Problem Set 3
5 points

The problems are taken from the text. Keep in mind starred problems have solutions in the back!

Chapter 1.4
Exercises #5(all), 8(all), 11(all)

Chapter 1.5
Exercises 2 (a,b,c), 3 (b,c,g)


Comments explaining the answer are in RED. The answers are in BLUE.
Chapter 1.5
2. For this problem, just for clarity about WHAT is being said, I will introduce logical notation. Let
P = "A and B are invertible matrices" and Q="The product AB is invertible." The statement of the theorem mentioned is "If P, then Q"

(a) The contraposition is "If ~Q, then ~P". Note that ~P is the statement, "Not both A and B are invertible matrices," or "Either A is not invertible, or B is not invertible. The outline of the proof by contraposition is:
Assume that AB is not invertible. Then ......... Then either A is not invertible or B is not invertible.
(b) The converse is "If Q then P". So the outline of the proof of the converse is
If AB is an intervertible matrix, then...   Then both A and B are invertible matrices.
(c) To prove the theorem by contradiction, we need to assume the theorem does NOT hold, and find a contradiction.
Suppose there exist invertible matrices A and B whose product AB is not invertible. Then..... a proposition R holds. Then.... ~R. This is a contradition. Therefore AB is invertible.

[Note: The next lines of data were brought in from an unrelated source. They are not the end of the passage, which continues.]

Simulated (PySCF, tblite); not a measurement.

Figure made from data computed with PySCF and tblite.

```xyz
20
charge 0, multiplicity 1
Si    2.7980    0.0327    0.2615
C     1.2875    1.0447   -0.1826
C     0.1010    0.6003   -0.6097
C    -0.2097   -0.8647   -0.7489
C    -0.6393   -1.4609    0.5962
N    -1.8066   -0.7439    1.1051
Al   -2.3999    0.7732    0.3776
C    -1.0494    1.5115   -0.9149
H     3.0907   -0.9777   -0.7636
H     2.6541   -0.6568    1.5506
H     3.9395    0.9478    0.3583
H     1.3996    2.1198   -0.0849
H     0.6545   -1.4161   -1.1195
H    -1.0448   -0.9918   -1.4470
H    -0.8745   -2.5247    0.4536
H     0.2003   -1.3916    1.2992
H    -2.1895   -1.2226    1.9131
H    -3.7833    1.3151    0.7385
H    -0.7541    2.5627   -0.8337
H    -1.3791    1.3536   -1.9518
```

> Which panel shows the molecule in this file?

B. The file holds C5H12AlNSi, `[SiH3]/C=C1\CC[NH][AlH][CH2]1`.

3(g) The contraposition is the statement  "if x is not even, then 8 divdes x^2-1."
Suppose x is odd, then x = 2k+1 for some integer k. Therefore x^2-1 = (2k+1)^2-1 = 4k^2 +4k +1-1 = 4(k^2+k). On the other hand, k^2+k is itself even, since k even implies k = 2m for some integer m, and thus k^2+k = 4m^2+2m = 2(2m^2+m) is even, and k odd implies k = 2m+1 so that k^2+k = (4m^2+4m+1)+1 = 2(2m^2+2m+1) is even. Therefore k^2+k = 2n for some integer n, and x^2-1 = 4(k^2+k)=4(2n) = 8n is divisible by 8.